Class 12 Mathematics Chapter 05 Continuity and Differentiability GSEB Solutions PDF
Question 1. If \( x = 2at^2, y = at^4 \) then find \( \frac{dy}{dx} \).
Answer: We are given the parametric equations:
\( x = 2at^2 \)
\( y = at^4 \)
First, we find the derivatives of \( x \) and \( y \) with respect to \( t \):
\( \frac{dx}{dt} = \frac{d}{dt}(2at^2) = 2a \cdot 2t = 4at \)
\( \frac{dy}{dt} = \frac{d}{dt}(at^4) = a \cdot 4t^3 = 4at^3 \)
Now, we can find \( \frac{dy}{dx} \) using the chain rule:
\( \frac{dy}{dx} = \frac{\frac{dy}{dt}}{\frac{dx}{dt}} = \frac{4at^3}{4at} \)
\( \implies \frac{dy}{dx} = t^2 \)
In simple words: We find how fast \( x \) and \( y \) change with \( t \), then we divide those rates to get how fast \( y \) changes with \( x \), which gives \( t^2 \).
Exam Tip: Remember to differentiate both \( x \) and \( y \) with respect to the parameter (here, \( t \)) separately before forming the ratio to find \( \frac{dy}{dx} \).
Question 2. If \( x = a \cos \theta, y = b \cos \theta \) then find \( \frac{dy}{dx} \).
Answer: We have the parametric equations:
\( x = a \cos \theta \)
\( y = b \cos \theta \)
First, we differentiate \( x \) and \( y \) with respect to \( \theta \):
\( \frac{dx}{d\theta} = \frac{d}{d\theta}(a \cos \theta) = -a \sin \theta \)
\( \frac{dy}{d\theta} = \frac{d}{d\theta}(b \cos \theta) = -b \sin \theta \)
Now, we calculate \( \frac{dy}{dx} \) using the chain rule:
\( \frac{dy}{dx} = \frac{\frac{dy}{d\theta}}{\frac{dx}{d\theta}} = \frac{-b \sin \theta}{-a \sin \theta} \)
\( \implies \frac{dy}{dx} = \frac{b}{a} \)
In simple words: We calculate how \( x \) and \( y \) change as \( \theta \) changes. Then we divide those change rates to determine how \( y \) changes with \( x \), resulting in \( \frac{b}{a} \).
Exam Tip: Pay attention to the signs of the derivatives of trigonometric functions. The sine terms cancel out, making the result a simple ratio of constants.
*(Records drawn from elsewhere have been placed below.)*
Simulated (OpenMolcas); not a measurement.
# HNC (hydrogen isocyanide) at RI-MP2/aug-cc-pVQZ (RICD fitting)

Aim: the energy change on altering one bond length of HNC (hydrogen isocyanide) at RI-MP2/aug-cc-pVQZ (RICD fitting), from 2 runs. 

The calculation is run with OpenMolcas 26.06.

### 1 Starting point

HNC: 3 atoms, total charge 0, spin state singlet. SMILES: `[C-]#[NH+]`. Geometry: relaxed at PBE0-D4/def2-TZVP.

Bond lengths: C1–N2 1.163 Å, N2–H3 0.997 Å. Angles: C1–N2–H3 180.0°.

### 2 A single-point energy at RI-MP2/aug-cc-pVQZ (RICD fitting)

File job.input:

Question 3. If \( x = \sin t, y = \cos 2t \) then find \( \frac{dy}{dx} \).
Answer: We are given the equations:
\( x = \sin t \)
\( y = \cos 2t \)
First, we differentiate \( x \) and \( y \) with respect to \( t \):
\( \frac{dx}{dt} = \frac{d}{dt}(\sin t) = \cos t \)
\( \frac{dy}{dt} = \frac{d}{dt}(\cos 2t) = -2 \sin 2t \)
We know that \( \sin 2t = 2 \sin t \cos t \). So, \( \frac{dy}{dt} = -2(2 \sin t \cos t) = -4 \sin t \cos t \).
Now, we find \( \frac{dy}{dx} \) using the chain rule:
\( \frac{dy}{dx} = \frac{\frac{dy}{dt}}{\frac{dx}{dt}} = \frac{-4 \sin t \cos t}{\cos t} \)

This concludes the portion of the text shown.